Guidelines for optimizing HoloVec applications.
Backend Selection
When to Use Each Backend
| Scenario | Backend | Reason |
|---|---|---|
| Development/debugging | NumPy | Simple, fast startup |
| Single operations | NumPy | Lowest overhead |
| GPU available | PyTorch | Hardware acceleration |
| Batch processing | PyTorch (GPU) | Parallel execution |
| Repeated operations | JAX | JIT compilation |
| TPU deployment | JAX | Native support |
Backend Performance Comparison
Operations on dim=10,000 vectors:
| Operation | NumPy | PyTorch CPU | PyTorch CUDA | JAX (JIT) |
|---|---|---|---|---|
| bind() | 0.1 ms | 0.1 ms | 0.01 ms | 0.01 ms |
| bundle(10) | 0.3 ms | 0.3 ms | 0.02 ms | 0.02 ms |
| similarity() | 0.05 ms | 0.05 ms | 0.005 ms | 0.005 ms |
Note
JAX times are after JIT warmup. First call is slower (~100ms).
Dimension Selection
Capacity vs Speed Trade-off
| Dimension | Capacity | bind() time | Memory |
|---|---|---|---|
| 512 | ~80 items | 0.01 ms | 4 KB |
| 2048 | ~330 items | 0.05 ms | 16 KB |
| 10000 | ~1600 items | 0.2 ms | 80 KB |
| 50000 | ~8000 items | 1.0 ms | 400 KB |
Recommendations
- Prototype/testing: 512-1024
- Production (moderate): 2048-4096
- High capacity needs: 10000+
- Memory constrained: Use sparse models (BSDC)
Model Performance
Operation Speed (dim=2048)
| Model | bind() | bundle(10) | similarity() |
|---|---|---|---|
| MAP | 0.03 ms | 0.15 ms | 0.02 ms |
| FHRR | 0.05 ms | 0.20 ms | 0.03 ms |
| HRR | 0.10 ms | 0.20 ms | 0.02 ms |
| BSC | 0.02 ms | 0.10 ms | 0.02 ms |
| BSDC | 0.02 ms | 0.15 ms | 0.01 ms |
| GHRR | 0.50 ms | 1.00 ms | 0.20 ms |
| VTB | 0.30 ms | 0.50 ms | 0.02 ms |
Model Selection by Speed
- Fastest: BSC, BSDC (binary ops)
- Fast: MAP (element-wise multiply)
- Moderate: FHRR, HRR (FFT-based)
- Slower: VTB, GHRR (matrix ops)
Batch Operations
Always prefer batch operations over loops:
# SLOW: Loop over similarities
similarities = []
for v in codebook_vectors:
similarities.append(model.similarity(query, v))
# FAST: Batch similarity
similarities = model.backend.batch_similarity(query, codebook_vectors)
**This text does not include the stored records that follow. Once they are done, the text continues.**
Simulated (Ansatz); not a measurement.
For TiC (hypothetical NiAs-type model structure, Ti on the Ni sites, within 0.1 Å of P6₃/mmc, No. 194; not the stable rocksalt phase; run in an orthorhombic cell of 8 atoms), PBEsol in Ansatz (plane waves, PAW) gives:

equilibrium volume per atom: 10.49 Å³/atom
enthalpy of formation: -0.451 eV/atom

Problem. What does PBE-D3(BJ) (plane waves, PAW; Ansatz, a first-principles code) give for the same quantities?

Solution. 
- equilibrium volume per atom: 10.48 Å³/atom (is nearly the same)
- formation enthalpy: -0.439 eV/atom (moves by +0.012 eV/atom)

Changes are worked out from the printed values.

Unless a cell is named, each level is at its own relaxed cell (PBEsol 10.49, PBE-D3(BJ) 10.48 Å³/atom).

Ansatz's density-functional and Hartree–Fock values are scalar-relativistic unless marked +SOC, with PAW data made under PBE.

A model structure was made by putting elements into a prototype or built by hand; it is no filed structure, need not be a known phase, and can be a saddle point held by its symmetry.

Speedup: 10-100× for large codebooks
Batch Encoding
# SLOW: Encode one at a time
vectors = [encoder.encode(x) for x in values]
# FAST: Batch encode (if encoder supports it)
vectors = encoder.batch_encode(values)
Memory Optimization
Dense vs Sparse
| Type | Memory (dim=10000) | Use Case |
|---|---|---|
| Dense float32 | 40 KB | Most models |
| Dense float16 | 20 KB | GPU inference |
| Sparse (1%) | 0.4 KB | BSDC |
Reducing Memory
# Use smaller dtype (GPU)
model = VSA.create('FHRR', dim=2048, backend='torch', dtype='float16')
# Use sparse model
model = VSA.create('BSDC', dim=50000, sparsity=0.01) # Only 500 active bits
# Clear unused vectors
del old_vectors
torch.cuda.empty_cache() # For PyTorch GPU
GPU Optimization
PyTorch CUDA
import torch
# Check GPU availability
print(torch.cuda.is_available())
print(torch.cuda.get_device_name(0))
# Create GPU model
model = VSA.create('FHRR', dim=4096, backend='torch', device='cuda')
# Move existing tensors to GPU
tensor_gpu = tensor.to('cuda')
Apple Silicon (MPS)
import torch
# Check MPS availability
print(torch.backends.mps.is_available())
# Create MPS model
model = VSA.create('FHRR', dim=4096, backend='torch', device='mps')
Note
MPS has full complex number support as of PyTorch 2.0.
JAX JIT Compilation
Warmup Pattern
import jax
model = VSA.create('FHRR', dim=2048, backend='jax')
# First call triggers compilation (slow)
a, b = model.random(), model.random()
c = model.bind(a, b) # ~100ms
# Subsequent calls are fast
for _ in range(1000):
c = model.bind(a, b) # ~0.01ms each
JIT Custom Functions
from jax import jit
@jit
def encode_and_bind(encoder, values, roles):
encoded = [encoder.encode(v) for v in values]
bound = [model.bind(e, r) for e, r in zip(encoded, roles)]
return model.bundle(bound)
Profiling
Timing Operations
import time
def benchmark(fn, iterations=100):
# Warmup
for _ in range(10):
fn()
# Measure
start = time.perf_counter()
for _ in range(iterations):
fn()
elapsed = time.perf_counter() - start
return elapsed / iterations * 1000 # ms
# Benchmark binding
ms = benchmark(lambda: model.bind(a, b))
print(f"bind(): {ms:.3f} ms")
Memory Profiling
import tracemalloc
tracemalloc.start()
# Your code here
vectors = [model.random() for _ in range(1000)]
current, peak = tracemalloc.get_traced_memory()
print(f"Current: {current / 1024:.1f} KB, Peak: {peak / 1024:.1f} KB")
tracemalloc.stop()
Best Practices
- Start simple: Use NumPy for development
- Batch when possible: Avoid Python loops
- Profile first: Find actual bottlenecks
- Match model to task: Don't use GHRR if MAP suffices
- Consider sparsity: BSDC for memory constraints
- Warm up JAX: Account for JIT compilation time
- Use appropriate dimension: Balance capacity vs speed